All The Plans, British band Starsailor’s third album, features a shot of a small boy kitted out in a school uniform, with a roomy cable knit sweater thrown on top, and fierce, adult-sized aviator sunglasses. He’s staring at the camera, expressionless, as a large moon mirror hangs behind him. Reflecting back on reflections, if you will.
It’s an apt metaphor for Starsailor, whose biggest hits –_2001’s “Good Souls” and 2002’s “Silence is Easy” –cemented the band’s reputation for solid rock-pop sounds. Essentially young men when they started out, the band is hugely popular in their native England, with ten of their songs hitting the UK Top 40 chart. With their fourth album, All The Plans, they bring more of the same singalong rock tunes, along with a touch of nostalgia and reverence. It all makes for nice, if not entirely memorable, listening –something producer Steve Osborne, who produced their first album, surely couldn’t have been aiming for. They’ve been quoted as saying they wanted to release a “classic” album, with little experimentation and differentiation in sound. What they’ve sacrificed, however, is sonic maturity. Considering the strength of their songwriting abilities, that’s disappointing.
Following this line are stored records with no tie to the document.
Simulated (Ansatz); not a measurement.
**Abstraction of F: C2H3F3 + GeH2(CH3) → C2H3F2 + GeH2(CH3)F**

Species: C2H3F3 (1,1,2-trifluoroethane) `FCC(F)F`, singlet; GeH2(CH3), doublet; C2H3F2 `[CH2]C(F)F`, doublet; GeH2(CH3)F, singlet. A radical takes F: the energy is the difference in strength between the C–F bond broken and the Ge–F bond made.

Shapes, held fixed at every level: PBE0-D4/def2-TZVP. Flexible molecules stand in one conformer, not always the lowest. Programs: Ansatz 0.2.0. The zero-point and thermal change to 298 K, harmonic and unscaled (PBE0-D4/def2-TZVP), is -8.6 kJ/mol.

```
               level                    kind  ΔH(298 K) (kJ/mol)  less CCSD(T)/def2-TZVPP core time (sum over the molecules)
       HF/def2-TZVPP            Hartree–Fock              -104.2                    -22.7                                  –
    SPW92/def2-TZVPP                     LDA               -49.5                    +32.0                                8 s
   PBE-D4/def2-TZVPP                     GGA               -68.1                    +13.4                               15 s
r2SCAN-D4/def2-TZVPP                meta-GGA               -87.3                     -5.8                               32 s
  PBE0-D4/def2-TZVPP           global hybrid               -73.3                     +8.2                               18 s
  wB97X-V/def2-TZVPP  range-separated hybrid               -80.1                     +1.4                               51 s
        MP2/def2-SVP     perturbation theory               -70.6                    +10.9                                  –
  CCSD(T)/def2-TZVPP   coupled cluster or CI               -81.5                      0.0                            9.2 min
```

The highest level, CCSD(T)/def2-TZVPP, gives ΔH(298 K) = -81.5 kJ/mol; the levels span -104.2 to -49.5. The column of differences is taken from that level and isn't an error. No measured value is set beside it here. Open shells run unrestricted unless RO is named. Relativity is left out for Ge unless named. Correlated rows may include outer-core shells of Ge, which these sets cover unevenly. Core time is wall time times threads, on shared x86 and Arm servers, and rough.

Named after the 1970 album by Tim Buckley, Starsailor enjoyed a meteoric rise to success following their 2000 Glastonbury Festival appearance. Their second album, Silence Is Easy, was initially produced by legendary producer (and now convicted felon) Phil Spector, and later finished by Blur regular John Leckie. As well as solo tours, the band has also opened for James Blunt, The Killers, and The Rolling Stones. Yet despite the rock pedigrees, Starsailor were, and remain, the polite, dreamy cousin of bad boys Oasis. Their third album finds the same tuneful pop-rock licks as the Bros. Gallagher, but without the harder edge of sound and loud, fist-pumping anthems. The first track off All The Plans, “Tell Me It’s Not Over,” is a pleading love ballad, with Walsh’s voice ringing out in its recognizable alarm-meets-drone style. The repeated piano line and strumming guitars leading to a crashing chorus is catchy and vaguely anthemic, but is, at its heart, a love song. Like the album’s title track, it has all the hallmarks of wanting to be, to use a British term, a dead cert number one. “Boy in Waiting” is a good enough tune, full of melodic catchiness and earthy, granola-esque guitars; its title reminds one of the cover image, particularly as Walsh sings of the fleeting nature of fame –“the heights climb from time to time” –and his band’s persistent desire to “be your lover, Hollywood.”
But what separates Starsailor from the innumerable other bands, British or otherwise, desiring after the same thing? There’s something too starkly contrasting between the band’s boyish earnestness and their lofty ambitions. There’s an even bigger divide between bands singing about wanting to be famous versus those who already act as if they are. “Neon Sky” is a solid track that finds Walsh turning over ideas of identity and ambition (again) and sounding more than a little like Richard Ashcroft, but unlike The Verve frontman, neither he nor his bandmates (keyboardist Barry Westhead, bassist James Stelfox, and drummer Ben Byrne) seem to have progressed in songwriting maturity since their inception nearly ten years ago.
And therein lies the problem. All The Plans doesn’t feel like an expansion on Starsailor’s earliest efforts. It’s frustrating, particularly since they’ve shown, more than once, that they are capable of excellence. What’s missing is the risk that would make them artistically interesting. While the album starts out strongly, with a string of ‘dead cert’ wannabe- pop-rock-hybrid hits, a depressing malaise of homogeneity sets in midway through, and by “Listen Up”, the penultimate track, Walsh’s soft call of “Listen up, we’re going to change the world” feels strangely disingenuous. This insertion of social consciousness isn’t just weirdly placed, but it’s sitting in a song that’s melodically dull, not for a minute matching the energy behind the intention.
It’s just possible Starsailor left their most interesting track for the end of All The Plans. The quiet “Safe At Home,” is beautifully sung, and simply performed. No bombast or audible predetermination to sound the way most might expect Starsailor should. And that’s a good thing. A simple guitar begins the track, followed by the addition of a basic drum line and keyboard/bass accompaniment. “There’s a cloud hanging over my head / I can’t block it out / so I’m going to bed.” It’s a deceivingly complex song, simply rendered, and yes, perhaps a bit risky. Shame the album couldn’t have been the same. Little boys grow up, and aviator shades are best-worn by those unafraid to fly.